AT_ttpc2024_1_k Sum is One

You are given a sequence $ A = (A_1, A_2, \dots, A_N) $ of length $ N $ consisting of $ 0 $ s and $ 1 $ s. Define a simple undirected graph $ G = (V, E) $ with $ \frac{N (N - 1)}{2} $ vertices as follows: - For every pair of integers $ (i, j) $ satisfying $ 1 \leq i < j \leq N $ , $ (i, j) \in V $ . This vertex is called vertex $ (i, j) $ . - For every triple of integers $ (i, j, k) $ satisfying $ 1 \leq i < j < k \leq N $ and $ A_i + A_j + A_k = 1 $ , there is an edge connecting vertex $ (i, j) $ and vertex $ (j, k) $ . - No other pairs of vertices have edges. Determine the number of connected components in $ G $ . You are given $ T $ test cases. For each test case, compute the answer.

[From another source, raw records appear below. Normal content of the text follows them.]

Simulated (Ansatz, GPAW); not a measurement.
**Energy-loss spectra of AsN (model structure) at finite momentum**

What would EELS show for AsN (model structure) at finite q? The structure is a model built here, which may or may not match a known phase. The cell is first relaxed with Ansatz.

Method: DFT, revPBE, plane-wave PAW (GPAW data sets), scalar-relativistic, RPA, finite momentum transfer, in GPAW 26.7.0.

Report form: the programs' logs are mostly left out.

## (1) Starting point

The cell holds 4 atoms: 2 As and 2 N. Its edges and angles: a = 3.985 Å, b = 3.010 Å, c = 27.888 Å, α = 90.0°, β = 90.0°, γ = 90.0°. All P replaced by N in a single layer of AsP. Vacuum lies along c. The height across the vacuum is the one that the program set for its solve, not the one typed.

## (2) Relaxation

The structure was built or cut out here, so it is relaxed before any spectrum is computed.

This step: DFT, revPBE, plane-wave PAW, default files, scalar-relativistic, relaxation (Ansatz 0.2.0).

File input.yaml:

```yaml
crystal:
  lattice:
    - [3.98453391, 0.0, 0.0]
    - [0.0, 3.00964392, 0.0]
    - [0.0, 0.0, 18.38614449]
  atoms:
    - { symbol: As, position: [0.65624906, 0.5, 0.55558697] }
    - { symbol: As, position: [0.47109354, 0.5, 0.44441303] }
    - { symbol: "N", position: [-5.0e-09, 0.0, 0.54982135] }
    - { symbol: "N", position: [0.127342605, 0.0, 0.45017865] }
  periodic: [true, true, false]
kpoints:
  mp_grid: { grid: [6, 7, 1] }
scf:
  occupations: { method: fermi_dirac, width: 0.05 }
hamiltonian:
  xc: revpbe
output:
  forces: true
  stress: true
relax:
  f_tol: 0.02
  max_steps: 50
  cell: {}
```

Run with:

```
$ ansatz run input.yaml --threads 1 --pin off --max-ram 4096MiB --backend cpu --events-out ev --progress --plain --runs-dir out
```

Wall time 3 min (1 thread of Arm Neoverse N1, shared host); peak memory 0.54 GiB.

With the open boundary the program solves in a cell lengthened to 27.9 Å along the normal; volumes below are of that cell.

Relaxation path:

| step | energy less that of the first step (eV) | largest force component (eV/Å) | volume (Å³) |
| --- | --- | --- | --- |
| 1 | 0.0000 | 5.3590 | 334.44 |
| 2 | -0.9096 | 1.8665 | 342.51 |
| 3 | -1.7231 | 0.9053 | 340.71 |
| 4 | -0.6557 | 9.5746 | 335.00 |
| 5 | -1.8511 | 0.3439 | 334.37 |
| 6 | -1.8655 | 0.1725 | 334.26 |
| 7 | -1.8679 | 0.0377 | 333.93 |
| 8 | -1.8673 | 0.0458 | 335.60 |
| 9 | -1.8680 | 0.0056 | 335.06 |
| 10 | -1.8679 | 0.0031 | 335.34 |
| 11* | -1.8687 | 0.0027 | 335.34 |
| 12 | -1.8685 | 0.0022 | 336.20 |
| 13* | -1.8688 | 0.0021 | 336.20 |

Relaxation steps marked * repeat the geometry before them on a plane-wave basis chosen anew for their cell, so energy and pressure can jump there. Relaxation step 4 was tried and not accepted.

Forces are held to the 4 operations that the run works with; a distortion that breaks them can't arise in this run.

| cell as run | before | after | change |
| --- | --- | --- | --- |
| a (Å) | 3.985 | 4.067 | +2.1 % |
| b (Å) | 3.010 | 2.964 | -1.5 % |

The input is given in the following format: > $ T $ $ \text{case}_1 $ $ \text{case}_2 $ $ \vdots $ $ \text{case}_T $ Here, $ \text{case}_i $ represents the $ i $ -th test case. Each test case is given in the following format: > $ N $ $ A_1 $ $ A_2 $ $ \cdots $ $ A_N $

For each test case, output the answer.

### Partial Score $ 30 $ points will be awarded for passing the test set satisfying the following constraints: - $ 1 \leq T \leq 1000 $ - $ 3 \leq N \leq 5000 $ - The total sum of $ N $ over all test cases in a single input is at most $ 5000 $ . ### Sample Explanation 1 For the first test case, the connected components are as follows: - $ \lbrace (1,2),(2,3),(2,4),(2,5),(3,4),(4,5) \rbrace $ - $ \lbrace (1,3),(3,5) \rbrace $ - $ \lbrace (1,4) \rbrace $ - $ \lbrace (1,5) \rbrace $ For the second test case, the graph has no edges, so the number of connected components is $ 10 $ . ### Constraints - All input values are integers. - $ 1 \leq T \leq 10^5 $ - $ 3 \leq N \leq 10^6 $ - $ A_i $ is $ 0 $ or $ 1 $ ( $ 1 \leq i \leq N $ ) - The total sum of $ N $ over all test cases in a single input is at most $ 10^6 $ .